Categories: News

FCCPC uncovers festive fare fixing by airlines

The Federal Competition and Consumer Protection Commission has uncovered patterns of suspected price manipulation by some domestic airlines during the December 2025 festive season, raising fresh concerns over consumer exploitation and competition in Nigeria’s aviation sector.

The findings were contained in an interim review released by the Commission’s Department of Surveillance and Investigations following an industry-wide probe announced in January. According to the agency, preliminary analysis showed ticket fares during the festive peak were significantly higher than prices recorded in January 2026, despite relative stability in key operating variables such as aviation fuel, taxes and foreign exchange.

In a statement signed by its Director of Corporate Affairs, Ondaje Ijagwu, the Commission said the forensic exercise compared domestic airline pricing during the December rush with post-peak fare levels. The agency noted that observed price differences appeared to reflect discretionary airline pricing decisions rather than external cost pressures.

Route-level analysis indicated that fare spikes coincided with reduced seat availability during predictable seasonal demand periods, suggesting possible deliberate supply constraints. On some high-density routes, peak fares were clustered within narrow ranges across multiple operators, a pattern the Commission said could indicate coordinated behaviour.

The report cited corridors such as Abuja–Port Harcourt where festive fares were several times higher than post-peak levels, with the difference on selected routes reaching about N405,000 for a single ticket. While acknowledging that seasonal demand, fleet utilisation and scheduling challenges can influence pricing, the Commission said these factors remain under review.

Executive Vice Chairman and Chief Executive Officer of the Commission, Tunji Bello, said the assessment was aimed at ensuring market outcomes align with competition and consumer protection principles. He stressed that the document was an interim report and that deeper structural and route-level analysis would determine whether regulatory or enforcement actions are required.

The agency said the findings could relate to provisions of the Federal Competition and Consumer Protection Act 2018, including sections addressing anti-competitive agreements, abuse of dominance, price-fixing, conspiracy and unfair dealings with consumers. Bello also disclosed that the probe would be extended to international airlines amid complaints that Nigerians pay higher fares than travellers in neighbouring countries on similar routes.

Airfare pricing has long been a major concern for travellers, especially during festive periods when demand surges. Airlines typically attribute high ticket costs to limited fleet capacity, expensive aviation fuel, forex constraints and operational challenges, while consumer groups accuse operators of exploiting predictable demand by restricting seat supply.

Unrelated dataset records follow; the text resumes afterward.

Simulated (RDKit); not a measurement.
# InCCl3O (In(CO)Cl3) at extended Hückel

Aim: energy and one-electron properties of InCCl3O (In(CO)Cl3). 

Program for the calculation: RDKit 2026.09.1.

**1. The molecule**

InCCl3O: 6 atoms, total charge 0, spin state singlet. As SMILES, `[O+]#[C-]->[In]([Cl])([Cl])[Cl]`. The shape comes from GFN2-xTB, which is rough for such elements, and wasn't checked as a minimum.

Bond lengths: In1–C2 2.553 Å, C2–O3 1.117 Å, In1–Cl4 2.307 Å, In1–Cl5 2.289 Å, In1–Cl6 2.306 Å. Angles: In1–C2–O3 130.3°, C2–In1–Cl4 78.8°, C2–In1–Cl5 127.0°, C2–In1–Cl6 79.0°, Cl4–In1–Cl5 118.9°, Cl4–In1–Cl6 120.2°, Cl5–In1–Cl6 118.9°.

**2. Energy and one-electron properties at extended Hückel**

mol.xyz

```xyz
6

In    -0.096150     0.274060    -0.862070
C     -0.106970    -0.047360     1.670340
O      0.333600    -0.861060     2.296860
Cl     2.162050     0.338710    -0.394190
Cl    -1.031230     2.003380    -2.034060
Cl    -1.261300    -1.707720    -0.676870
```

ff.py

Responding to the allegations, the spokesman for the Airlines Operators of Nigeria, Obiora Okonkwo, criticised the Commission’s intervention, arguing that regulators lack the technical expertise to determine airfare pricing. He warned that such actions could harm the survival of domestic carriers, insisting pricing decisions reflect operational realities rather than manipulation.

The ongoing probe could influence pricing transparency and competition across Nigeria’s aviation sector if the Commission proceeds with enforcement measures, as regulators intensify efforts to strengthen consumer protection and fair market practices.